Anti-bribery enforcement is increasingly an international affair as agencies around the world continue to coordinate across borders in the investigation and resolution of large-scale bribery cases.
However, 2019 was a relatively slow year for enforcement in transnational bribery cases, a recent report published by TRACE International has found.
According to the anti bribery business association’s Global Enforcement Report for 2019, both global and US enforcement numbers in cases involving the bribery of foreign officials dropped: a 19 per cent decrease in US enforcement actions and a 45 per cent decrease in non-US enforcement. As of the end of 2019, Brazil was conducting the most investigations concerning the alleged bribery of domestic officials by foreign companies, followed by India and China.

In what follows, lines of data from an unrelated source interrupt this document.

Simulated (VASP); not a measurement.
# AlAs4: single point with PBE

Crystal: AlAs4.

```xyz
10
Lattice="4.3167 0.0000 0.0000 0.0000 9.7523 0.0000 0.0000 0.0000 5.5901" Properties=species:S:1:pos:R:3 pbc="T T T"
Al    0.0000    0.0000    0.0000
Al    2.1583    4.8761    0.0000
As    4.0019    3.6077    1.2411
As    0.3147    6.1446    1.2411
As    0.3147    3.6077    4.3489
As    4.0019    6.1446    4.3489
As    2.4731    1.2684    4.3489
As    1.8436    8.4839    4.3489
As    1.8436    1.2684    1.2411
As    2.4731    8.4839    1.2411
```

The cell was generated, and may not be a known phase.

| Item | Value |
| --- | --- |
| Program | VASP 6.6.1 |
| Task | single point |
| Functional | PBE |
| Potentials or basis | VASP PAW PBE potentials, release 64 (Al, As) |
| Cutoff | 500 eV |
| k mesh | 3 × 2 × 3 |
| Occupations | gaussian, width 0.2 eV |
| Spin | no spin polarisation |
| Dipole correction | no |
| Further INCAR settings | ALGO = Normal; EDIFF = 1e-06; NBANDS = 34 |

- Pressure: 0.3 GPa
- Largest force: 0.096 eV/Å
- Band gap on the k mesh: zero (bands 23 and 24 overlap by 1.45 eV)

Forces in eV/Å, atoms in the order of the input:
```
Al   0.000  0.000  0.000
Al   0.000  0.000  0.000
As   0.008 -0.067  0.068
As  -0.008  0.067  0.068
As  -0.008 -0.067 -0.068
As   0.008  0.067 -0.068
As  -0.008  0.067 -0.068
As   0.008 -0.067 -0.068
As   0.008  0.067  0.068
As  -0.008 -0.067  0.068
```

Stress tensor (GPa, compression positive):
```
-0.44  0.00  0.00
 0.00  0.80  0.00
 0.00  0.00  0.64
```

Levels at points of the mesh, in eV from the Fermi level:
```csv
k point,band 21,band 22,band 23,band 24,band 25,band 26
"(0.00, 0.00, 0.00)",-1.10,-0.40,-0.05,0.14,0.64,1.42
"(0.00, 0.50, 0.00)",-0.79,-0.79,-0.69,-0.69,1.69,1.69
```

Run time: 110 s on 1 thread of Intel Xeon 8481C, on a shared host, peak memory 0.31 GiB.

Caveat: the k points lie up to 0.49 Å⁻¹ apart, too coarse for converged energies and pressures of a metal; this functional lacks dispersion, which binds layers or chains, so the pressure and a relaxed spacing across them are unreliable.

Globally, the largest share of all investigations concerning alleged bribery of either domestic or foreign officials was registered in the extractive industries, engineering and construction, as well as the aerospace and security sectors.
The highest number of investigations concerning the foreign bribery of domestic officials occurred in the Asia Pacific region (29 per cent), followed by the Americas (27 per cent) and Europe (23 per cent). Among the more than 60 investigations in European countries, 34 were conducted in emerging Europe: Poland (nine cases), Hungary (six cases), Croatia (four cases), Czechia (two cases), Latvia (two cases), North Macedonia (two cases), as well as Armenia, Bulgaria, Lithuania, Montenegro, Serbia, Slovakia and Slovenia (one case in each country).
In 2019, only Czechia, Hungary, Romania and Ukraine reported investigations concerning the bribery of foreign officials.
“Most of the Central and Eastern European countries mentioned have only a few investigations or enforcement actions, a stark contrast with the high bribery risk indicated by indexes such as the TRACE Bribery Risk Matrix,” Alexandra Wrage, the president of TRACE International tells Emerging Europe, adding that a partial explanation for this may be that some Central and Eastern European economies are not significantly exposed to western business, as in the examples of Belarus and Moldova, countries that do not appear at all in the Global Enforcement Report.
“However, we suspect there is another factor at play,” Ms Wrage continues, noting that some Central and Eastern European countries – as former republics of the USSR – find themselves in the crosshairs of the confrontation between the West and Russia—and to a lesser extent, the United States and China.
“These countries share a corrupt Soviet past, with their planned economies and post-Soviet wild capitalism. Russia has a history of using corruption as a geopolitical tool to help itself claim this region as its sphere of influence,” she adds.
TRACE International suspects that there may be significant geopolitical motivations and considerations for the pervasive corruption in this region on the one hand, and an underwhelming external anti-corruption response on the other.
Sustained, principled anti-corruption action from the outside against corrupt elites may push a country in limbo toward Russia, as happened in Ukraine in 2013. This approach could also stir up uncontrolled anti-corruption public sentiment, inviting Russia’s covert involvement or even outright military intervention, and undermining the modestly corrupt but pro-western governments.
“As in the case of Ukraine, a less direct approach we have seen is an attempt by western governments to boost local anti-corruption laws, rather than applying the sometimes blunt tool of US anti-bribery enforcement. Anti-corruption efforts will also continue to materialise in the form of trade leverage, as well as requirements for loans from development banks,” Ms Wrage concludes.